Earlier this month I began working with Rostie & Associates as a new recruiter on their team. As someone who has very recently been caught up in the rat race that is looking for a job, it’s been a nice change of pace being on the other side. Having experienced both sides of the job search market, I thought I would share some things I’ve learned along the way.
Whether you’re looking for a job or are looking for a candidate, communication is key. The way we prepare for, approach, and conduct conversations has a great impact on the type of relationships we build. I’ve found that authenticity and transparency go a long way and have helped me to really connect with the people I’ve contacted. I approach my calls in an open and honest way, looking to make a connection and build a relationship, rather than make a sale. Taking this approach, I’ve found people to be much more receptive and welcoming to my calls. Similarly, it’s important to be confident in who you are what you’re offering in a way that doesn’t come across as arrogant or irritating.
You want to feel comfortable with yourself and what you have to offer while also respecting the person on the other end of the phone, and their current situation.

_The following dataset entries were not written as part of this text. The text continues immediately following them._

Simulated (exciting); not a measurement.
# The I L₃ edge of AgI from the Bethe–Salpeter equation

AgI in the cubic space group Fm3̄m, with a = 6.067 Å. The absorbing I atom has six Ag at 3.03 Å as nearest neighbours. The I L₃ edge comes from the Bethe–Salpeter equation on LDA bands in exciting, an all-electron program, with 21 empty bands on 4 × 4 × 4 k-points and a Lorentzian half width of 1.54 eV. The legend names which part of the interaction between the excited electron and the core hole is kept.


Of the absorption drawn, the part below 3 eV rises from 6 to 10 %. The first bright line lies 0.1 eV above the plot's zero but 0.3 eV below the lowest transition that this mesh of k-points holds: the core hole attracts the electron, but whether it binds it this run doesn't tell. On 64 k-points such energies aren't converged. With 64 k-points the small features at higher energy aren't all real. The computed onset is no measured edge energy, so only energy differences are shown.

Another thing I’ve noticed is that in an increasingly digital and connected world it’s never been more important to pick up the phone and actually build a relationship. With social media platforms, like LinkedIn, it’s easy to connect with someone and chat online without ever meeting face to face, or even speaking over the phone. I think we sometimes find ourselves perceiving these online relationships to be stronger than they truly are and have a false sense of security if you may. Taking the time or initiative to pick up the phone, even for just a brief conversation, really goes a long way in fostering your business relationships.
At the end of the day, when it comes to recruiting you’re not just selling a job, you’re selling the candidate on yourself and how you can provide for them. If you want a candidate to take a chance and take a job, then you have to make them comfortable and find a way for them to trust you. That is why I find being honest, transparent and open to be the best approach.